Transformations and Timestamps
Contents
9.4. Transformations and Timestamps#
Sometimes a feature is not in a form well-suited for analysis, and so we transform it. There are many reasons a feature might need a transformation: the value codings might not be useful for analysis; we may want to apply a mathematical function to a feature; or we might want to pull information out of a feature and create a new feature. We describe these three basic kinds of transformations: type conversions, mathematical transformations, and extractions.
- Type conversion
This kind of transformation occurs when we convert the data from one format to another to make the data more useful for analysis. We might convert information stored as a string to another format. For example, we would want to convert prices reported as strings to numeric (like changing the string
"$2.17"
to the number 2.17) so that we can compute summary statistics. Or we might want to convert a time stored as a string, such as"1955-10-12"
, to apandas Timestamp
object. Yet another example occurs when we lump categories together, such as reducing the 11 categories for age in DAWN to 5 groupings.

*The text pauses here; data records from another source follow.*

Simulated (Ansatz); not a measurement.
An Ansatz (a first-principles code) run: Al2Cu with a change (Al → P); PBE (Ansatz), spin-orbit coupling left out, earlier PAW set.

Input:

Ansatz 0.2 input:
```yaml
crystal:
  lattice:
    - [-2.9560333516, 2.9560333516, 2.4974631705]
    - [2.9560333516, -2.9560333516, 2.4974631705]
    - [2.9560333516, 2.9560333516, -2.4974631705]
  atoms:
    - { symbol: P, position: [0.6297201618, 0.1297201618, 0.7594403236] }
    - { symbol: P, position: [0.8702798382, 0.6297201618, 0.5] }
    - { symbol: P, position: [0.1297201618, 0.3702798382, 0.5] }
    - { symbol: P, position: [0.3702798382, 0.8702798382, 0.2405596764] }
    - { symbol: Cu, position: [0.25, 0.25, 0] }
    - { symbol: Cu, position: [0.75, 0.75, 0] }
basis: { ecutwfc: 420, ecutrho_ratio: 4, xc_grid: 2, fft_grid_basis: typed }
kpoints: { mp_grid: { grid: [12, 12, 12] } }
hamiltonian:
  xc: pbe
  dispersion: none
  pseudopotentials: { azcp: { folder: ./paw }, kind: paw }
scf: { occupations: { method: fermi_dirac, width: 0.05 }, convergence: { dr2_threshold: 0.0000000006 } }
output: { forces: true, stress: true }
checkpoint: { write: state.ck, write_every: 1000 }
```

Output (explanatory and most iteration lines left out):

- Mathematical transformation
One kind of mathematical transformation is when we change the units of a measurement from, say, pounds to kilograms. We might make unit conversions so that statistics on our data can be directly compared to statistics on other datasets. Yet another reason to transform a feature is to make its distribution more symmetric (this notion is covered in more detail in Chapter 10). The most common transformation for handling asymmetry is the logarithm. Lastly, we might want to create a new feature from arithmetic operations. For example, we can combine heights and weights to create body mass indexes by calculating \(\text{height} / \text{weight}^2\).
- Extraction
Sometimes we want to create a feature by extraction, where the new feature contains partial information taken from another feature. For example, the inspection violations consist of strings with descriptions of violations, and we may only be interested in whether the violation is related to, say, vermin. We can create a new feature that is
True
if the violation contains the word vermin in its text description andFalse
otherwise. This conversion of information to logical values (or 0-1 values) is extremely useful in data science. The upcoming example in this chapter gives a concrete use-case for these binary features.
We cover many other examples of useful transformations in Chapter 10. For the rest of this section, we explain one more kind of transformation related to working with dates and times. Dates and times appear in many kinds of data, so it’s worth learning how to work with these data types.
9.4.1. Transforming Timestamps#
A timestamp is a data value that records a specific date and time.
For instance, a timestamp could be recorded like Jan 1 2020 2pm
or
2021-01-31 14:00:00
or 2017 Mar 03 05:12:41.211 PDT
.
Timestamps come in many different formats! This kind of information can be useful for analysis,
because it lets us answer questions like, “What times of day do we have the most website traffic?”
When we work with timestamps, we often need to parse them for easier analysis.
Let’s take a look at an example. The inspections dataframe for the San Francisco restaurants includes the date when restaurant inspections happened:
insp.head(4)
business_id | score | date | type | |
---|---|---|---|---|
0 | 19 | 94 | 20160513 | routine |
1 | 19 | 94 | 20171211 | routine |
2 | 24 | 98 | 20171101 | routine |
3 | 24 | 98 | 20161005 | routine |
By default, however, pandas
reads in the date
column as an integer:
insp['date'].dtype
dtype('int64')
This storage type makes it hard to answer some useful questions about the data.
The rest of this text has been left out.